|Publication number||US8164475 B2|
|Application number||US 11/720,443|
|Publication date||Apr 24, 2012|
|Filing date||Nov 28, 2005|
|Priority date||Dec 3, 2004|
|Also published as||CA2590503A1, CA2590503C, EP1831724A1, US20080007422, WO2006059079A1|
|Publication number||11720443, 720443, PCT/2005/4551, PCT/GB/2005/004551, PCT/GB/2005/04551, PCT/GB/5/004551, PCT/GB/5/04551, PCT/GB2005/004551, PCT/GB2005/04551, PCT/GB2005004551, PCT/GB200504551, PCT/GB5/004551, PCT/GB5/04551, PCT/GB5004551, PCT/GB504551, US 8164475 B2, US 8164475B2, US-B2-8164475, US8164475 B2, US8164475B2|
|Inventors||Steven Martin Hudson|
|Original Assignee||Expro North Sea Limited|
|Export Citation||BiBTeX, EndNote, RefMan|
|Patent Citations (11), Non-Patent Citations (4), Classifications (9), Legal Events (2)|
|External Links: USPTO, USPTO Assignment, Espacenet|
This invention relates to downhole communication.
Various systems of cableless downhole communication have been proposed but there is a continuing need to provide systems and apparatus which simplify the installation and operation of such systems.
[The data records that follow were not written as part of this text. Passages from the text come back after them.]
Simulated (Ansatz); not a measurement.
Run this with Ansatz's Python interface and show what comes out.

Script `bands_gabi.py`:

One particular system is described in U.S. Pat. No. 5,394,141. In this case a method of transmission of signals from a downhole location is described where contact is made between surrounding metallic structure, typically tubing in a well, at two spaced locations. These locations are separated by a large distance to allow the technique to work. In U.S. Pat. No. 5,394,141 it is stated that it is desirable to provide a spacing of at least 9 metres and preferably much more than this between the contacts to give good operation. Whilst it is discussed in less detail in U.S. Pat. No. 5,394,141 the idea of receiving signals using two such contacts spaced by such a large distance is also mentioned. Where a system such as that described in U.S. Pat. No. 5,394,141 is used for receiving signals there will be a large impedance between the spaced contacts. One of these contacts is connected to one input or terminal of a component such as an amplifier and the other contact is connected to another input or terminal of the component, e.g. amplifier.
A particular problem with putting the ideas of U.S. Pat. No. 5,394,141 into practice, is that it is difficult to install two contacts separated by the large distances required to make the system of U.S. Pat. No. 5,394,141 function.
It is an object of the present invention to provide apparatus which allows the reception of signals downhole without the need for having contacts spaced by such large distances.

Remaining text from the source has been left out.